Williams also alleges disparate treatment of a similarly situated employee, which can supply a basis for an inference of race discrimination. Yang, 79 F.4th at 964. At the pleading stage, a plaintiff need “only show that the employees engage in the same or similar conduct but with disparate treatment.” Thompson v. Westmore Indus., No. 164024, 2017 WL 2841228, at *5 (D. Minn. June 14, 2017) (cleaned up) (citing Norman v. Union Pac. R.R. Co., 606 F.3d 455, 461 (8th Cir. 2010)); see also Wimbley v. Cashion, 588 F.3d 959, 962 (8th Cir. 2009). Williams meets this standard in his Amended Complaint.

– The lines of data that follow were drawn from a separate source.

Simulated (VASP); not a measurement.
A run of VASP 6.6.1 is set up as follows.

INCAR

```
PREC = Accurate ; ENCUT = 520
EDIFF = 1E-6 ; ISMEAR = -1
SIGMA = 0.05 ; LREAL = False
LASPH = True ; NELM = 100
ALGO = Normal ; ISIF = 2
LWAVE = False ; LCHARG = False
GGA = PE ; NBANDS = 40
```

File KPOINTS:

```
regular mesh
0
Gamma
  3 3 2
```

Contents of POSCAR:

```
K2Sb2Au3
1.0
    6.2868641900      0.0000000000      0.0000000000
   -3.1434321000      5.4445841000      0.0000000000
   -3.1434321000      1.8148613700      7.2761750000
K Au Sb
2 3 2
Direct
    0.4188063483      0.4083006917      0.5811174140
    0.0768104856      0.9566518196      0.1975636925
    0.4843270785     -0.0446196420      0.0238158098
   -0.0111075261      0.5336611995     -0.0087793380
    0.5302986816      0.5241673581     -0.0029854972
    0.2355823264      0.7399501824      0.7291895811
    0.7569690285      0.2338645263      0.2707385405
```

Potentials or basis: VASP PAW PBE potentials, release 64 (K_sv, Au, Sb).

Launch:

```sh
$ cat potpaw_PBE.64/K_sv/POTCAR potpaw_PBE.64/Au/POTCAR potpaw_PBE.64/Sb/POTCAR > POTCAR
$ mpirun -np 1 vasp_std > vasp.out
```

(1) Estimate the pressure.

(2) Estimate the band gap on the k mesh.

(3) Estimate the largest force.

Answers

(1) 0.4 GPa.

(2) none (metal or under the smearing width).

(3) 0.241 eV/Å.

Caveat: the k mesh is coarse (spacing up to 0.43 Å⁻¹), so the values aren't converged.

Williams claims that while a white employee engaged in inappropriate physical contact with a student without a resulting investigation or termination, KIPP terminated Williams the day that he was charged with similar allegations. The white teacher, who was employed in a similar position as Williams at the same institution, engaged in inappropriate physical conduct with a student. Violence against a student and inappropriate physical conduct meet the pleading requirement of “same or similar conduct.” Thompson, 2017 WL 2841228, at *5. Further, Williams was terminated while the white employee was not. On these facts, Williams has pleaded that KIPP treated someone outside of Williams's protected class differently for similar conduct and has therefore sufficiently alleged disparate treatment.
2. “But For” Causation
KIPP argues that because Williams failed to plead his race was the “but for” cause of his termination, his claim must fail. A plaintiff bringing a claim under § 1981 has the burden to show that race was the “but for” cause of his injury throughout the life of the claim. Comcast Corp. v. Nat' Assoc. of African Am.-Owned Media, 589 U.S. 327, 333-36 (2020). It is therefore insufficient, even at the pleading stage, to show that race was merely a potential reason or motivating factor. Id. The Supreme Court declined to explain how the “but for” cause fits within the McDonnell Douglas framework. Id. at 340-41. Reconciling the application of McDonnell Douglas with “but for” causation is difficult, but at this stage, the Court need not resolve that issue.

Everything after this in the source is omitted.